The death of 9-year-old Roman Miller has led to strong calls for change for students who walk or bike to school.

SARASOTA, Fla. — County commissioners voted Tuesday to direct municipal, law enforcement and school staff to work together on how to create safer routes to school following the death of  9-year-old Roman Miller.

Miller was killed after being hit by a pickup truck as he and his sister rode their bikes to nearby Brentwood Elementary on Monday morning. The two were in a crosswalk at the intersection of Nodosa Drive and Webber Street, where investigators say the driver stopped to let Miller’s sister pass but claimed to have never seen Miller.

RELATED: 9-year-old boy riding bike to school dies after being hit by truck in Sarasota County

As a memorial at the intersection where Miller was killed grows, so do questions about the state’s so-called "two-mile rule." Under Florida law, the rule lets schools off the hook for bus service for students—like Roman—who live within two miles of their school.

It’s a rule the family’s longtime friend-turned spokesperson Joshua Morrison calls ridiculous.

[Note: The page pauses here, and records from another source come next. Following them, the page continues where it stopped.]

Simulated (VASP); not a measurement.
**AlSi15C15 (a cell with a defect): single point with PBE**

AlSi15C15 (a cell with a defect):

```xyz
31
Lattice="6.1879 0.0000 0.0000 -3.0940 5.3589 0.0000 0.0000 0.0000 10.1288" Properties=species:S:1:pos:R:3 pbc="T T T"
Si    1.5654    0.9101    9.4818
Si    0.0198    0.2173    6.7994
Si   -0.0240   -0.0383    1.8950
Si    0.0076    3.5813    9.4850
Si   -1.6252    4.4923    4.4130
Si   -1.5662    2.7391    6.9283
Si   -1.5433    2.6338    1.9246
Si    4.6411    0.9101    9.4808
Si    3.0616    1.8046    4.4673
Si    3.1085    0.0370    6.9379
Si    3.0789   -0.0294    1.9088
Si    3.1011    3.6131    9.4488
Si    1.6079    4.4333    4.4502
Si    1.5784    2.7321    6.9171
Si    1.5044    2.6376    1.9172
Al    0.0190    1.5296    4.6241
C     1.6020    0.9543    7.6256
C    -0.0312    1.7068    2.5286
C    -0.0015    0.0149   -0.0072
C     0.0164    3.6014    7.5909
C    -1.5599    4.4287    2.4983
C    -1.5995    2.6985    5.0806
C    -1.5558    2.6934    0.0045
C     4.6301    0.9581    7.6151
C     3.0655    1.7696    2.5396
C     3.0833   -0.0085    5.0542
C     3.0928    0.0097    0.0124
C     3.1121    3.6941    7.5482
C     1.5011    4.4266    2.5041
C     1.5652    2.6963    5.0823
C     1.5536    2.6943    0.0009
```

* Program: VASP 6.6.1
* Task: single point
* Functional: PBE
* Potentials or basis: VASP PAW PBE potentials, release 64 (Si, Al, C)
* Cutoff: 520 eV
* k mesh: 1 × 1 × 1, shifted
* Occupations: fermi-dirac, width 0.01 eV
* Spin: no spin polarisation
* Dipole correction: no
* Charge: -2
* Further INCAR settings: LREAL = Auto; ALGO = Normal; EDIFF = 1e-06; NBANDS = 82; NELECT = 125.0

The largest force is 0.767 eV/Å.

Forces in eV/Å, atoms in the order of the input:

On Tuesday, County Commissioner Christian Ziegler acknowledged his own concerns with the two-mile rule but Morrison questions why similar concerns raised in the past have gone unanswered until now.

“There's been countless people who've tried talking to the commission and school board over the past couple years,” Morrison said. “It's a shame that something like this has to happen for them to quickly do something."

Ziegler told commissioners staff should look into what can be done to improve safety beyond just speed bumps or more crossing guards. He suggested creating designated "safe routes" for students who walk or ride their bikes to school.

"Where if we have main corridors taken care of and maybe we extend crossing guards a little bit father and we make it clear that if you get from your house to one of these corridors you get a safe route to school,” he said.

“Getting kids to school safely, I can’t think of anything that’s more important for this commission.”

It’s a welcome step, Morrison says, but one that comes too late for the Millers.

"Pardon my French but, get off your butt and this could've been avoided,” he said.

No timetable has been set for when these recommendations should be completed.

In the meantime, a vigil for Roman is planned for this 6 p.m. Thursday at Brentwood Elementary for his classmates and the neighborhood.

Florida Highway Patrol says the deadly crash remains under investigation and charges against the driver, 25-year-old Charity Lamb, are still pending.